I asked Mark Shafer, one of my instructors at iPad Rehab, if he thought some kind of board/solder/chip disconnect was causing the CPU core separation. “Nope, but I wish,” he said. Shafer has a 6P hanging around his home workshop, and has looked at others under microscopes. If there was a repairable board issue with the 6P bootloop, or he heard a credible rumor of one, he would offer to fix it. I asked if that meant the issue was likely deep, dark, chip-making magic. “Dark magic, for sure,” he said.

Flexion or soldering faults also fail to explain the other phones that suffered the Boot Loop of Death. Of the five phones included in LG’s bootloop settlement, three (the Nexus 5X, LG G4, LG V10) used the Snapdragon 808 SOC, with its 20nm fabrication platform made by TSMC and a core-swapping big.LITTLE setup. Two of the bootlooping phones (LG V20 and G5), however, used a Snapdragon 820, fabricated by a different company (Samsung), without the big.LITTLE architecture.

XCnathan32, the original disable-the-big-core fixer, spent a couple weeks deep inside his 6P, trying to figure out exactly why the big cores were failing when called upon. Reading through the thread, there’s a lot of optimism that there’s some kind of voltage or software fix just out of reach. But the recurring response is that there’s just something wrong with the way this CPU works; it’s a minor grace that it’s wrong in a way that allows a tricky work-around. I traded a message with osm0sis, the XDA admin who kept up some of the 6P fixes, but he lacked for any deeper insight, as well. 

Perhaps the SOCs were binned (selected as viable product, despite faults) a bit too aggressively. Without numbers from Google or LG’s settlements on how many phones were affected, it’s hard to say how many people might have been part of a bad batch.

I can’t say with absolute certainty what caused the bootloops that killed a lot of phones in the mid-2010s. While hot, quirky Snapdragon models are one common aspect to all of them, there are many other parts that power, interact with, and regulate the operation of a SOC. Early on in the saga, LG told customers that a booting issue with the G4 was caused by “a loose contact between components.” Google’s one employee cited a hardware issue in one oft-linked Reddit thread. But the G4 was still included in the later bootloop settlement. Phones, of course, can also have more than one fault.

Even if Qualcomm’s SOCs were to blame, companies like Google and Huawei and LG might not want to point fingers or demand too much of the company. Qualcomm, declared a “monopolist” by the FTC for its aggressive cellular modem business, still dominates the SOC market. Apple doesn’t offer its SOCs outside its products. The alternatives are Samsung, Huawei’s (relatively new) HiSilicon, and not much else. Google and LG continue to use Snapdragon SOCs in their phones.
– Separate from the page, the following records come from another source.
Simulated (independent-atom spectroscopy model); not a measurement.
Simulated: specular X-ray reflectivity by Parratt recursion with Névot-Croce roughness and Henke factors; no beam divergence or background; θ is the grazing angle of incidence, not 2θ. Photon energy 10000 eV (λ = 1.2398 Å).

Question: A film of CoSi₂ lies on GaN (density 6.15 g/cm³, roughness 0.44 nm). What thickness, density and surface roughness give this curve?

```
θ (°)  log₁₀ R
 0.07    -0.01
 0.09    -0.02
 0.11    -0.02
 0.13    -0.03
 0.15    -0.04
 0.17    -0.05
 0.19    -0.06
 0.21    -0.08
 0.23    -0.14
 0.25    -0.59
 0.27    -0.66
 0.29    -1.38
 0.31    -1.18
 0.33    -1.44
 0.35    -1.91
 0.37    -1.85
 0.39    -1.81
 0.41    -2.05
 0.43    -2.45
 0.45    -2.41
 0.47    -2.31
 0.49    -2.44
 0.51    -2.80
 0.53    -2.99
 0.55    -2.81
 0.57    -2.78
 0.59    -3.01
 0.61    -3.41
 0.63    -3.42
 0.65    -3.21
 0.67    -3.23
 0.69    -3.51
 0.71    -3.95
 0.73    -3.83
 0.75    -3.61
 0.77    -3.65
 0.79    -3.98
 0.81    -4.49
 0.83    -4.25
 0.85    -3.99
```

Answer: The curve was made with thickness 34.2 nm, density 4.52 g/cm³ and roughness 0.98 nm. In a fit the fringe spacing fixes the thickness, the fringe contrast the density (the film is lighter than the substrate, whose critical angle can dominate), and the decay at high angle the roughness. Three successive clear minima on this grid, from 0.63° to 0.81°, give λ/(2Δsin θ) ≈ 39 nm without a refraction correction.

I can say, however, that some truly dedicated fixers fought through the most inscrutable malfunction, with little to no support from the device makers, in admirable fashion. It’s hard not to root for the person wielding a hair dryer against the conglomerates. Let’s hope next time they don’t have to work quite so hard.


Note: iFixit has a business relationship with Google. Google did not have input or access to this post before it was published.